My friend John’s a drywall contractor. He keeps his costs down by outsourcing.
John keeps his employee count low. And he outsources as many functions as he can. A few years ago, this didn’t seem to be fashionable. But times change. And in these tough economic times, where cutting costs is in favor and employee related expenses are on the rise, outsourcing seems to be back in vogue. Most smart business people, like John, use outside contractors to do as much as possible.
And why not? Just about everything in John’s life can be outsourced. His bookkeeping. Payroll. Computer support. Filing. Fixing toilets. Everything.

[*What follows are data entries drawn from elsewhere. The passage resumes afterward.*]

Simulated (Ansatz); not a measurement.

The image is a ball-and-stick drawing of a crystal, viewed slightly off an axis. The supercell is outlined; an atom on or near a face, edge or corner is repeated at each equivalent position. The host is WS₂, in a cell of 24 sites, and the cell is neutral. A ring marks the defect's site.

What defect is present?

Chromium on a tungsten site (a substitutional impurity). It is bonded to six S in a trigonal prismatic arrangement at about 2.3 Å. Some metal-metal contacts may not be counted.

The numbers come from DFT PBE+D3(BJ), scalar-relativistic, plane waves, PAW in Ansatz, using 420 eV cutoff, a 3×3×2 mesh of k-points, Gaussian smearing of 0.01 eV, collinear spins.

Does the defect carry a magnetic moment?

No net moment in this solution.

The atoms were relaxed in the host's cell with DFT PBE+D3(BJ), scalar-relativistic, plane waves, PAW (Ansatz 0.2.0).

And nowadays, there are more ways than ever to find contracted help. Two websites I know, Elance.com and Guru.com, are right now matching thousands of companies with contractors. Both sites allow a user to search for and find independent workers anywhere in the world, “interview” them online, as well as accept and manage work and payments to them. Elance, for example, makes money when the work is delivered.
When employers make a payment to their service providers, Elance deducts between 6.75% and 8.75% from the payment to cover its costs and transfers the remaining amount directly to the service provider’s account. They also sell membership plans too. I’ve done some worked with the good people at Elance directly and like their service. If you don’t want to deal with a middleman at all, then there are plenty of independents to be found on Craigslist too and that’s totally for free.
When John finds someone to do a job for him, he rarely worries about where that person’s located. That’s because there are so many remote connection tools available today, like Windows Terminal Services and products from Citrix that he can hire people anywhere he wants and then get them connected to the office. So if he finds a great marketing person in Idaho, or an excellent bookkeeper in Waco, he can have them work right from home. Technology has made outsourcing really easy for him.
But penny pinchers like John have to be careful nowadays. There are pretty strict rules about who’s an employee and who’s a contractor. If you break the rules, you may not only be stuck for that person’s back employment taxes but penalties and interest too. And if the IRS thinks this was less than an “honest” mistake then criminal charges could also happen. Not good.
The IRS has rules to follow and a link to them is here: http://www.irs.gov/pub/irs-pdf/p1779.pdf. The good news is that John has common sense. He makes sure that his contractors have no workspace at his offices. He does the appropriate filings. He also likes to see his contractors do work for other people and to that end he’s in the past referred some of them to his customers and suppliers. The more his outsourced telemarketer can show that she’s an independent business with many of her own clients the less of a case the IRS has saying that John’s her employer.
John keeps a close eye on the people he hires as contractors. He talks to them a few times a week. He looks at the invoices they send him and understands the hours they’re charging. In some cases, like when he sends a sub-contractor out to do a job at a customer, he’ll only pay when the job is done. Even as he keeps a close eye out on his independents he still likes to back off a little and let them operate on their own.
That’s because John allows his independent contractors to be…independent. He gives them the respect of a fellow business owner. That’s because they are. He negotiates with them as if they are an independent business. That’s because they’re supposed to be.
Sure, John’s lazy. He doesn’t like to do things for himself. And he doesn’t like to hire more employees. So he outsources. A lot. Because that’s what smart business people do when times are tight. To cut costs. But also to grow their business.